The U.S. economy expanded at a pace of 3.5% annual growth during the months from July to September fueled by automotive and real estate stimulus. Now that the recession is over, analysts have begun the debate of how strong the recession will be.
JP Morgan Chase (NYSE: JPM)’s chief economist, Bruce Kasman, told the Wall Street Journal in an interview that he predicts the U.S. will continue growing at an annualized rate of about 3.5% for the remainder of the year. Goldman Sach’s (NYSE: GS) chief economist, Jan Hatzius, paints a less optimistic picture and predicts that economic growth will taper off to just 1.5% by the end of the year.

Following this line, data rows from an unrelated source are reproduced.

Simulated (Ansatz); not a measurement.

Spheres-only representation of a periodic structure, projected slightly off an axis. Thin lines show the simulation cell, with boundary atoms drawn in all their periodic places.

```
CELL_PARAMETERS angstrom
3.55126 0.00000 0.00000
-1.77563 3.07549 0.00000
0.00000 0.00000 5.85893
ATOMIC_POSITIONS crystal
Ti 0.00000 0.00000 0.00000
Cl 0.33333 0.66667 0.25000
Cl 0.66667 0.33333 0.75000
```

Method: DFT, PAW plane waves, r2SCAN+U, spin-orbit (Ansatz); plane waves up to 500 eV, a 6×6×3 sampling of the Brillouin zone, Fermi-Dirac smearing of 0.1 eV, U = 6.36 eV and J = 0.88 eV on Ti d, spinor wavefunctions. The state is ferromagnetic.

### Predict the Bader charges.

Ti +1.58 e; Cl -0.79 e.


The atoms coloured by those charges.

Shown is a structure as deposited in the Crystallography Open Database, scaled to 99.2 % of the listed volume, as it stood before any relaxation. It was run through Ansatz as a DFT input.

In their interviews with the WSJ, both economists said the climb out of the recession will be slower than most would hope. Kasman commented, “We’re going to get more growth than people expect, but a lot less than we need.” Hatzius added, “We do have some improvement [in our forecast] and I do think there will be some healing on the surface but I don’t think it’s enough to offset the loss of the stimulus that’s been behind a large part of the improvement we’ve seen over the last six or nine months.”
“I also think we’ll probably start to see some job growth in the course of 2010, starting in the second quarter, but we’ve got the unemployment rate rising through 2010 and that’s a direct reflection of the fact that GDP growth just isn’t strong enough,” said Kasman.
Both economists predict that the Federal Reserve won’t be tightening up its monetary policy until the beginning of 2011. Kasman said, “The Fed’s job here is to reflate the economy and I think when they see success on that front they’ll start to act potentially aggressively, but we don’t have the Fed tightening until sometime in early 2011.” Hatsius believes that the risks of deflation outpace any potential risks from inflation, citing a potential double dip recession that could drop prices even lower.
Kasman and Hatsius agreed that there will likely be a second round of economic stimulus from Congress. Kasman commented, “I would agree with Jan that if his forecast is tracking there’s a need and I think an important need for more stimulus.”